All bus, taxi drivers to wear badges

The Transport minister, Mr Abraham Byandala (L), hands over a card to a bus driver at Face Technologies offices in Kampala on Friday. PHOTO BY STEPHEN OTAGE

What you need to know:

Underway. Under the new guidelines, all the drivers will be required to display the badges which are currently being distributed to them free of charge

Kampala.
Beginning Tuesday, all drivers of taxis and passenger buses will be required to wear identification badges.

“Starting Tuesday we shall be arresting all those without the badges because drivers must know that these are permanent jobs. They are going to be answerable to the Ministry of Works and the police,” Police Commissioner for Traffic, Dr Steven Kasiima, said at the launch of the badges for public service vehicles (PSV) drivers and new enhanced computerised driving permits at Kyambogo, on Friday.

Wearing badges is the government’s new initiative to crack down on incompetent drivers to reduce the increasing road carnage in the country.
A recent verification exercise by the Uganda police and the Transport Licensing Board discovered that half of the passenger bus drivers who were tested were found incompetent.

Dr Kasiima said that out of 1,000 bus drivers who were presented by bus owners for vetting prior to the launch of the new policy, only 534 were found competent.

He said the majority had history of causing accidents, reckless driving, driving under influence of alcohol while others did not have the necessary qualifications.

“Many drivers are poorly trained and drive vehicles of the class they are not qualified for while others are ignorant of traffic regulations, road signs and markings,” he said.

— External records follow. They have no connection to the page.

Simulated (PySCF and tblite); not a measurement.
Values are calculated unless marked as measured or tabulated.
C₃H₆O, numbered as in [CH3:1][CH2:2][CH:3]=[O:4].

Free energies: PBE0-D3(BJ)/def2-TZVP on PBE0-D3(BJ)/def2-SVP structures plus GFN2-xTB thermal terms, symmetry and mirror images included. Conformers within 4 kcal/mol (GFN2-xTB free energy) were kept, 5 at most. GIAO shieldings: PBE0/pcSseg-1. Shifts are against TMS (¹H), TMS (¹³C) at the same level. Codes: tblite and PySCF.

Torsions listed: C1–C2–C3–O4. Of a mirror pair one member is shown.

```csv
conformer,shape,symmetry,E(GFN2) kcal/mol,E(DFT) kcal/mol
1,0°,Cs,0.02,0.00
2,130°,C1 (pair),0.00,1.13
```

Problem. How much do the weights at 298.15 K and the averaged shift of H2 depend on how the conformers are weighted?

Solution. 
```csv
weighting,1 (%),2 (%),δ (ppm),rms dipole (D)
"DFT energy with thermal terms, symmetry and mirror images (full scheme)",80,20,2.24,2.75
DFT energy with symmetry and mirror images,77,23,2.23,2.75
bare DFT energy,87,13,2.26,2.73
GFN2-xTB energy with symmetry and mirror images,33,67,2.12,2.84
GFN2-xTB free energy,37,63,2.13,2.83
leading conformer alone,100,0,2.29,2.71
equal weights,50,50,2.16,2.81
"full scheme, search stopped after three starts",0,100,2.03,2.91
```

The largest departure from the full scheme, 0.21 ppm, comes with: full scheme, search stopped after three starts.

Under the new policy, drivers of PSVs will wear identification badges which they get after they have been vetted, tested and proven competent by the police and the Transport Licensing Board.

The Minister for Transport and Works, Mr Abraham Byandala, who launched the policy, said the new measures will affect even drivers of private omnibuses and boda-bodas (motorcycles) riders.

“Until today, a driver was only required to possess a valid driving permit to drive a PSV. A person who wishes to drive a PSV shall have to be first vetted by both the Police and the Transport Licensing Board to ensure that such a person is competent,” he said.

Mr Byandala said the new policy will also check whether a PSV driver has attained the right age to drive a particular class of vehicle or, in the case of an existing driver, has a clean record of driving passenger vehicles.

The government will also provide an updated national data base of competent and accredited drivers of PSVs and goods vehicles.
Dr Kasiima said that since the introduction of the Safeway-Right Way campaign supported by the World Bank in 2012, traffic accidents have drastically reduced on Uganda’s highways.